Session #03: Multimodal Learning with Deep Boltzmann Machines

NOTICE: To resolve upcoming conflicts with meetings and courses, we are changing our meeting time to Fridays at 4:15pm. The location is still the CS Lab (although we may start getting a room if there are distractions).

Presenter: Thomas Flynn
Date: Friday January 22 2016 at 4:15pm
Location: CS Lab – Rm 4435
Materials: JMLR 2014, NIPS 2012, Paper Website (Includes code)

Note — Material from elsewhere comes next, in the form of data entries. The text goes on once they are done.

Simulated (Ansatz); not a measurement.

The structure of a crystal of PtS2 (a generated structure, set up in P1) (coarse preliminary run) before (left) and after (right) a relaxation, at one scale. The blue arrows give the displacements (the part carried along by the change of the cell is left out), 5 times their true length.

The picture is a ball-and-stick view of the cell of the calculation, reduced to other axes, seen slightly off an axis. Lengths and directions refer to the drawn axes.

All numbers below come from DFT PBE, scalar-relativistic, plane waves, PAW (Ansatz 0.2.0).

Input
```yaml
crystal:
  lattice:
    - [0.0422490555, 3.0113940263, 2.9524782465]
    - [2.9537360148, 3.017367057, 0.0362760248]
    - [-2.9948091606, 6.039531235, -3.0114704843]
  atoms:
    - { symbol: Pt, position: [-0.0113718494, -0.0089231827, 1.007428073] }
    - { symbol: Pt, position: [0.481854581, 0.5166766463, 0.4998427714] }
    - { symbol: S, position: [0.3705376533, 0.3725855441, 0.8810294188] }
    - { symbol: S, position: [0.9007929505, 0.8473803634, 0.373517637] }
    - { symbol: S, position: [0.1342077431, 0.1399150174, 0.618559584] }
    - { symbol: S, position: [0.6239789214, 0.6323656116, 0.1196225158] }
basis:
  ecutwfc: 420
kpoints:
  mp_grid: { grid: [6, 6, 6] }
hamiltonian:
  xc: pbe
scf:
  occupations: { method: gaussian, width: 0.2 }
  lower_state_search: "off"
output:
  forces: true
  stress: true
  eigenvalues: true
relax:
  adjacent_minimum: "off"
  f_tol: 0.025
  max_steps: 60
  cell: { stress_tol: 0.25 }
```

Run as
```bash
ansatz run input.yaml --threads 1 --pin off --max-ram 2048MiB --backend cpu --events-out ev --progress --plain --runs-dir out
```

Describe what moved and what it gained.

Paper Abstract: A Deep Boltzmann Machine is described for learning a generative model of data that consists of multiple and diverse input modalities. The model can be used to extract a unified representation that fuses modalities together. We find that this representation is useful for classification and information retrieval tasks. The model works by learning a probability density over the space of multimodal inputs. It uses states of latent variables as representations of the input. The model can extract this representation even when some modalities are absent by sampling from the conditional distribution over them and filling them in. Our experimental results on bi-modal data consisting of images and text show that the Multimodal DBM can learn a good generative model of the joint space of image and text inputs that is useful for information retrieval from both unimodal and multimodal queries. We further demonstrate that this model significantly outperforms SVMs and LDA on discriminative tasks. Finally, we compare our model to other deep learning methods, including autoencoders and deep belief networks, and show that it achieves noticeable gains.